Kayak To Klemtu: Clunky Dramedy Scores Strong Green Message Despite Itself
By Liam Lacey
Rating: C
A 14-year-old First Nations girl makes a 500-kilometre kayak trip along British Columbia’s inter-island Inside Passage waterway as a last request from a dying uncle in Kayak to Klemtu. The feature from Heiltsuk/Mohawk filmmaker Zoe Leigh Hopkins is blessed with an idyllic setting on the shores of the Great Bear Rainforest and a righteous pro-environmental message but the impact is undermined by a script that wobbles between earnestness and stilted humour.

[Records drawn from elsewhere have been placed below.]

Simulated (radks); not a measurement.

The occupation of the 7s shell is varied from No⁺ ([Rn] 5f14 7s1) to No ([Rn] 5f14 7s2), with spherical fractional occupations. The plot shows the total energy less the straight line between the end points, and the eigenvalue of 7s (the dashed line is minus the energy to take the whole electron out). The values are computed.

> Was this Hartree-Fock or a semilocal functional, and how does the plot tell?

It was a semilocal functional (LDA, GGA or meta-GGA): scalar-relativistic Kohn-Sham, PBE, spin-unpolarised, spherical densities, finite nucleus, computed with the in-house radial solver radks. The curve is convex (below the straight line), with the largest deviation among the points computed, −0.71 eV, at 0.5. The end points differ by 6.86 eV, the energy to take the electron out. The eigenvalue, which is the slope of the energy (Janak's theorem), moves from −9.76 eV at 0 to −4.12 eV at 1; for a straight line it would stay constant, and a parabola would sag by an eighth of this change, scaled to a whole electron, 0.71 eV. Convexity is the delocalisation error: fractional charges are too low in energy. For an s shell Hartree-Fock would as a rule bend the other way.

For better or worse, this is the sort of issue-oriented film that teachers like to show to middle-school classes.
Ella (Ta’Kaiya Blaney) is handed a big responsibility by her uncle Dave (Evan Adams). He wants her to travel to her family’s home community of Klemtu, home of the Kitasoo people, to address a government hearing on the potential impact of a pipeline and proposed oil-tanker traffic through ancestral fishing waters. The late Uncle Dave, a saintly presence seen in flashbacks and heard in poetic voice-over, guides her on her mission.
Blaney is a photogenic and self-confident performer, and this might have been a more compelling film if Ella had been permitted to take this spirit journey alone (like Reese Witherspoon in Jean-Marc Vallée’s Wild but with a political purpose). Here, she’s cast in the role of a self-righteous adolescent in a thinly drawn family dramedy.
The characters include Dave’s non-Native widow, school-teacher Cory (Sonja Bennett), whose ineptness with all things outdoors is over-mined for comedy. Dave’s curmudgeonly brother Don (Lorne Cardinal) is an anti-environmentalist grump who, inevitably, eventually reveals his vulnerable sensitive side. Dave’s white slacker stepson Alex (Jared Ager-Foster) is determined to go back to the Klemtu community where he lived as a kid.
Dialogue can be wincingly clunky: “We all have a Klemtu-sized hole in our hearts,” says one character.
The best case for the film’s environmental message is when the characters are out of the frame. While an onscreen map intermittently traces the 25-day voyage, we experience some glorious overhead drone shots of the kayaks cutting through the water, sunsets, seals, whales and eagles, who will clearly not benefit from an oil spill in their lives.
Kayak To Klemtu. Directed by Zoe Leigh Hopkins. Written by Hopkins, Michael Sparanga and Scooter Corkle. Starring Ta’Kaiya Blaney, Sonja Bennett, Lorne Cardinal, Evan Adams, and Jared Ager-Foster. Opens May 25 at Toronto’s Carlton Cinema and in other cities throughout the spring/summer.